C5 W4 A1 E3AssertionError: Wrong unmasked weights

I am getting this error in the scaled_dot_product_attention function .

attention weights - (3, 4)
V shape - (4, 2)
<class ‘tensorflow.python.framework.ops.EagerTensor’>

AssertionError Traceback (most recent call last)
in
1 # UNIT TEST
----> 2 scaled_dot_product_attention_test(scaled_dot_product_attention)

~/work/W4A1/public_tests.py in scaled_dot_product_attention_test(target)
60 assert np.allclose(weights, [[0.2589478, 0.42693272, 0.15705977, 0.15705977],
61 [0.2772748, 0.2772748, 0.2772748, 0.16817567],
—> 62 [0.33620113, 0.33620113, 0.12368149, 0.2039163 ]]), “Wrong unmasked weights”
63
64 assert tf.is_tensor(attention), “Output must be a tensor”

AssertionError: Wrong unmasked weights

Could not figure out the cause of this in the code. Any help is appreciated.

If none of these search results help, please click my name and message your notebook as an attachment.

I have sent you the notebook

Please fix the following:

  1. When calculating the matmul_qk, k is not multiplied directly. It’s transformed before multiplication. See the equation in the markdown for details.
  2. It’s safer to use negative indexing to find dk since earlier dimeisions are not fixed.
  3. For if mask is not None case, read this hint: Multiply (1. - mask) by -1e9 before applying the softmax.
  4. Calculation of output is incorrect. Go back to the equation and notice that there are only 2 terms and not 3.

Balaji,

Thanks for the response .

in this -

  1. For if mask is not None case, read this hint: Multiply (1. - mask) by -1e9 before applying the softmax.
    Where is this -1e9 factor coming from? What do we need to do?
    does it read “(1 dot -mask) * -1e9”

Thanks
Bimal

See this:

I do not understand how k should be transformed before multiplication. Where is this explained?
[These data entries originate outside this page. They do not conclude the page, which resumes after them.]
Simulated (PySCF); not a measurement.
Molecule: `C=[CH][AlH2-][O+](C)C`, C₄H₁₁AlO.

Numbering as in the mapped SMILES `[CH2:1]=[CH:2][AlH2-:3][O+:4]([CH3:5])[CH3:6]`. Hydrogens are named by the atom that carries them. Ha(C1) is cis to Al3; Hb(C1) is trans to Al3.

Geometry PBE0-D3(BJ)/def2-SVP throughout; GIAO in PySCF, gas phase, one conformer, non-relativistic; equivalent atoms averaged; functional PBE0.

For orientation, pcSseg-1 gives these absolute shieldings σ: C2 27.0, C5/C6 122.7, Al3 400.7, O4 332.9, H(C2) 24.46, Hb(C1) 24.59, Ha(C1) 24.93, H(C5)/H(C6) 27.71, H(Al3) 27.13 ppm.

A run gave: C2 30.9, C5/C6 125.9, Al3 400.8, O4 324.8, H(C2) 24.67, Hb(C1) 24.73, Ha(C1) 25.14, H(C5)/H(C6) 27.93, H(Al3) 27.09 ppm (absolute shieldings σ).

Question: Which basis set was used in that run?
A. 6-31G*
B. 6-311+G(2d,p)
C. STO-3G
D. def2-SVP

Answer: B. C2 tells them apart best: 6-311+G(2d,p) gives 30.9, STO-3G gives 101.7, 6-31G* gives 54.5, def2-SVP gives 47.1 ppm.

What I meant was the transpose operation being applied to the key before multiplication.

Here are the steps:

  1. matmul_qk is created by multiplying the query and the key, keeping shapes in mind.
  2. dk should be initialized to the correct value based on shape of the key.
  3. scaled_attention_logits is calculated by dividing 2 quantities (see steps 1 and 2 for reference)
  4. If mask is not None, add the mask to the logits computed thus far.
  5. Attention weights is computed by performing softmax on the computed logits.